Speaking about his reasoning behind legalizing marijuana, Mujica said:
“We’ve given this market as a gift to the drug traffickers,” the 78-year-old Jose Mujica said, “and that is more destructive socially than the drug itself, because it rots the whole of society.”
His plan was to give the drugs over to the people and take it out of the hands of the drug dealers. To this end, he has proposed not just legalizing the use of marijuana (as other countries have done), but go further. He has legalized every aspect of what was once the drug trade. Citizens are allowed to grow, distribute, and smoke the plant without fear of being labeled a criminal. He also plans to offer the drug at state-run dispensaries for as little as $1 a gram, further undercutting the illegal drug trade in the country.

5. He brought the legalization of gay marriage to Uruguay
Uruguayans celebrate after gay marriage law is signed.
Uruguayans celebrate after gay marriage law is signed.
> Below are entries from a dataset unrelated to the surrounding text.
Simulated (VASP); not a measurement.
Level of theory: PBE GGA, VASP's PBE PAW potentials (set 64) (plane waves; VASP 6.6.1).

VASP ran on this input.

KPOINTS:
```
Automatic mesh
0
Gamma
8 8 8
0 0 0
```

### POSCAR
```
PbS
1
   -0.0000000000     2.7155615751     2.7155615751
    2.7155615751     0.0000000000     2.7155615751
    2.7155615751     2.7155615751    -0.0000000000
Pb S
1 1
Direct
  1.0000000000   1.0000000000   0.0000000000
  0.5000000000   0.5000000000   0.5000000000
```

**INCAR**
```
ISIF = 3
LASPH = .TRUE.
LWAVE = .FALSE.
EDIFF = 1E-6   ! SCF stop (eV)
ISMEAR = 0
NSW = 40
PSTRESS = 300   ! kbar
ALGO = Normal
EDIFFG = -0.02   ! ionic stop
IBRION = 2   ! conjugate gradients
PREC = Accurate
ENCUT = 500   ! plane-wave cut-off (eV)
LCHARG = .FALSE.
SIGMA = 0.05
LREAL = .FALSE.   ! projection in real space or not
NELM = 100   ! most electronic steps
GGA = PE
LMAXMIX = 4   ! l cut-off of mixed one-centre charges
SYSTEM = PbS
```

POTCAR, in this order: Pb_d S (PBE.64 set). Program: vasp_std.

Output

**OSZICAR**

While many countries continue to adopt gay marriage rights only slowly (and some have even regressed), Uruguay spent this summer becoming the 2nd country in South America to legalize gay marriage (and only the 12th in the world). Uruguay, a largely Catholic country, would not be considered an obvious choice to lead the way in gay rights, but under Mujica and his liberal allies in government, the country managed to pass the law with hardly a fuss. Since then Uruguayan gay couples have been flocking to government offices to get marriage licenses.